Site of Lebanon
Historical marker location:Settlers traveling to this area of Texas after it opened for settlement as part of the Peters Colony found free land, clear spring water and plenty of timber. Those who decided to stay named it Lebanon and began to establish homes and farms. On March 1, 1860, the U.S. Postal Service granted a post office to Lebanon, with Phillip Huffman serving as first postmaster.
Although a general store begun by Z. T. Rainey in 1858 closed during the Civil War, other businesses soon were established. Located on the route of the historic Preston Road/Shawnee Trail, Lebanon was a popular stopping place for cattle drivers who used that road as their north-south route. Primarily a farming community, the town grew in the 1880s and 1890s to include a blacksmith shop, dry goods store, a saddlery, churches, doctors' offices, a hotel, tavern and other businesses. A two-story union school was built in 1885 to serve the schoolchildren in the community.

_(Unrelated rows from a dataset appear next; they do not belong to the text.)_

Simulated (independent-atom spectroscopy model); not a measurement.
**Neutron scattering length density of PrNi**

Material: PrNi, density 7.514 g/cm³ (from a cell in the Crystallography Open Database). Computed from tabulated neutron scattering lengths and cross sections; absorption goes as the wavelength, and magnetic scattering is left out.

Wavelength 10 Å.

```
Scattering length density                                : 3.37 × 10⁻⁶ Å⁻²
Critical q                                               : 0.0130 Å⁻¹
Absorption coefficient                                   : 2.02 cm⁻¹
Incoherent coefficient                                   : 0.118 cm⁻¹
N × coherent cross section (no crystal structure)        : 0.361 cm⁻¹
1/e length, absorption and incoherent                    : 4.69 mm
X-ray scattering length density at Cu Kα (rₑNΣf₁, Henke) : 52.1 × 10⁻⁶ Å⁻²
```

In 1902, the St. Louis and San Francisco Railroad bypassed Lebanon, which resulted in an exodus of residents and businesses to the new railroad town of Frisco. The school closed in 1947, and by 1959 there were fewer than a dozen homes remaining in Lebanon. As the 21st century dawned, only three buildings stood from the original townsite, but the history of Lebanon remains as a part of the urban and suburban development in this part of Collin County.
(2002).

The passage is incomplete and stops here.